SCRANTON, Pa. — There could be more bad news for taxpayers in the city of Scranton for 2020. At Wednesday night’s school board meeting, members vote...

SCRANTON, Pa. -- There could be more bad news for taxpayers in the city of Scranton for 2020. At Wednesday night's school board meeting, members voted on a proposed budget that's set to raise property taxes again.

The financial problems in the Scranton School District have been no secret, and now taxpayers will pay more because of it.

The school board approved a proposed budget that includes a 3.4 percent tax increase next year, but even with the tax hike, there's still a $2.7 million deficit.

"3.4 is still a hardship. It is still another burden on the backs of the taxpayers in this city, but at least it is a more reasonable number," said Scranton School Board director Katie Gilmartin.

Board members know that raising property taxes is an unfavorable decision, but a necessary one, and they hope that keeping the number lower will help those that have a harder time paying their taxes.

"I am certainly pleased that we did not have to get to 6.7. We weren't even granted the exception to get to that point. I really hope that we have an opportunity to understand how those dollars serve our students and really understand why a little bit of a hardship now might stave off a worse hardship in the future," Gilmartin said.

Llewellyn Miller is a former educator and thinks the school district's decision is the right one.

"I think if it benefits the schools and gives our students a better chance at keeping the programs that are vitally important, such as music and arts and extracurriculars such as speech and debate. I think it's extremely important, and I'm willing to pay a little bit more," Miller said.

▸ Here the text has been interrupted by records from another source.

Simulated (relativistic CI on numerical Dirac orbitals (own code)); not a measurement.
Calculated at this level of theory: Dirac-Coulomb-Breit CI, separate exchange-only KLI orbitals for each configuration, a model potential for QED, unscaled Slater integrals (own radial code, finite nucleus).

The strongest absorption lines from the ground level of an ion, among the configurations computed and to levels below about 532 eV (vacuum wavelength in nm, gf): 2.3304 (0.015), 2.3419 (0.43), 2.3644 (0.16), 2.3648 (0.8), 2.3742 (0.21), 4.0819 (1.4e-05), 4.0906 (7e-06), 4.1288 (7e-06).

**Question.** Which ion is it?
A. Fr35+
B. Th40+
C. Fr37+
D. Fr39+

Antonios Kalyvas owns the Boulevard Diner and has property in Scranton, and isn't pleased with the hike.

"When you own properties, and you pay a lot of taxes already, the 3 percent is a lot of money. If you pay $1,000, OK, it's nothing, but when you pay $15,000 or $20,000 a year, the 3 percent is 3 percent. If they go up for four years, you can't afford it," said Kalyvas.

The school board will vote to approve the final budget sometime in December.